[Bug 2125145] Re: [SRU] Makedumpfile: Errors and Page Exclusions When Opening Kernel Crashdump Files Generated on the Latest HWE Kernel
Dave Jones
2125145 at bugs.launchpad.net
Mon Dec 15 14:33:28 UTC 2025
Thanks for the updated diffs; sponsoring for questing:
Uploading crash_8.0.6-1ubuntu2.25.10.1.dsc
Uploading crash_8.0.6-1ubuntu2.25.10.1.debian.tar.xz
Uploading crash_8.0.6-1ubuntu2.25.10.1_source.buildinfo
Uploading crash_8.0.6-1ubuntu2.25.10.1_source.changes
--
You received this bug notification because you are a member of Ubuntu
Sponsors, which is subscribed to the bug report.
https://bugs.launchpad.net/bugs/2125145
Title:
[SRU] Makedumpfile: Errors and Page Exclusions When Opening Kernel
Crashdump Files Generated on the Latest HWE Kernel
Status in crash package in Ubuntu:
Fix Released
Status in makedumpfile package in Ubuntu:
Fix Released
Status in crash source package in Noble:
New
Status in makedumpfile source package in Noble:
New
Status in crash source package in Plucky:
New
Status in makedumpfile source package in Plucky:
Fix Released
Status in crash source package in Questing:
New
Status in makedumpfile source package in Questing:
Fix Released
Status in crash source package in Resolute:
Fix Released
Status in makedumpfile source package in Resolute:
Fix Released
Bug description:
Note: Original description is at the bottom of this report
[Impact]
The current versions of Makedumpfile and Crash in the -updates pocket
on Noble do not support the latest hardware enablement kernel for that
platform, which is 6.14. There are several architecture-dependent and
kernel flavor-dependent behaviours that I will outline below, but the
steps to reproduce are the same.
Reproducer steps:
-----------------
Boot into a hardware enablement kernel. For example, on arm64 use the
6.14.0-1008-nvidia-64k kernel:
KERNEL_VERSION=6.14.0-1008-nvidia-64k
DISTRO=noble
sudo apt update
sudo apt install ubuntu-dbgsym-keyring
echo "deb http://ddebs.ubuntu.com ${DISTRO} main restricted universe multiverse
deb http://ddebs.ubuntu.com ${DISTRO}-updates main restricted universe multiverse | \
sudo tee /etc/apt/sources.list.d/ddebs.list
sudo apt update
sudo apt install linux-image-${KERNEL_VERSION}
sudo apt install linux-image-unsigned-${KERNEL_VERSION}-dbgsym
Modify grub's cmdline to specify a crashkernel: GRUB_CMDLINE_LINUX_DEFAULT="quiet splash crashkernel=512M" # Or similar
sudo update-grub
sudo apt install kexec-tools kdump-tools crash makedumpfile
sudo systemctl enable kdump-tools
sudo systemctl start kdump-tools
sudo reboot
echo c | sudo tee /proc/sysrq-trigger
After the machine recovers,
crash /usr/lib/debug/boot/<kernel-dbgsym> /var/crash/<dump-dir>/<dump-
file>
Results on Arm64
----------------
crash 8.0.4
Copyright (C) 2002-2022 Red Hat, Inc.
...
For help, type "help".
Type "apropos word" to search for commands related to "word"...
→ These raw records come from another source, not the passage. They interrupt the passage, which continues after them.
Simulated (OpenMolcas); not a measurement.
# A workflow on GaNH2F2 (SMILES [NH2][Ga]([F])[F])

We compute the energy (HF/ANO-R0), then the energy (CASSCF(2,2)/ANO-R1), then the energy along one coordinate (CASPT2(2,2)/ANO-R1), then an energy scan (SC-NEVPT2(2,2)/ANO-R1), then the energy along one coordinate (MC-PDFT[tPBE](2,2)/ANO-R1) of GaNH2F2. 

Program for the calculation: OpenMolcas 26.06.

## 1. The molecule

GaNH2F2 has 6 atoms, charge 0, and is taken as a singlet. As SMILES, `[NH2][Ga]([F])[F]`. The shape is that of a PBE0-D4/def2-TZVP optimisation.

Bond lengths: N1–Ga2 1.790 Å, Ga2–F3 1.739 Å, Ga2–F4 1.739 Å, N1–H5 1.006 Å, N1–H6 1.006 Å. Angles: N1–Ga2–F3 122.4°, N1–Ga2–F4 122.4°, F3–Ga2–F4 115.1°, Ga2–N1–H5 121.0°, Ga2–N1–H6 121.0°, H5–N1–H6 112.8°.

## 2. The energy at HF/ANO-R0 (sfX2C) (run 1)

please wait... (gathering task table data)
crash: page excluded: kernel virtual address: ffff07ffa042d8e0 type: "xa_node.slots[off]"
Results on amd64
----------------
On an amd64 machine, using a kernel such as linux-
image-6.14.0-29-generic results in crash failing to open. No error is
printed but we don't obtain the prompt:
crash 8.0.4
...
For help, type "help".
Type "apropos word" to search for commands related to "word"...
# Program exits and no prompt is presented
[Test Plan]
* Ensure that with the proposed combination of makedumpfile and crash is capable of generating and subsequently opening crashdumps on the HWE and GA kernels available for that platform. Here is the mapping ATOW:
Noble GA: 6.8
Noble HWE: 6.14
Plucky (interim release, no HWE): 6.14
Questing (interim release, no HWE): 6.17
Resolute (development): 6.17 (as of Oct. 14th 2025)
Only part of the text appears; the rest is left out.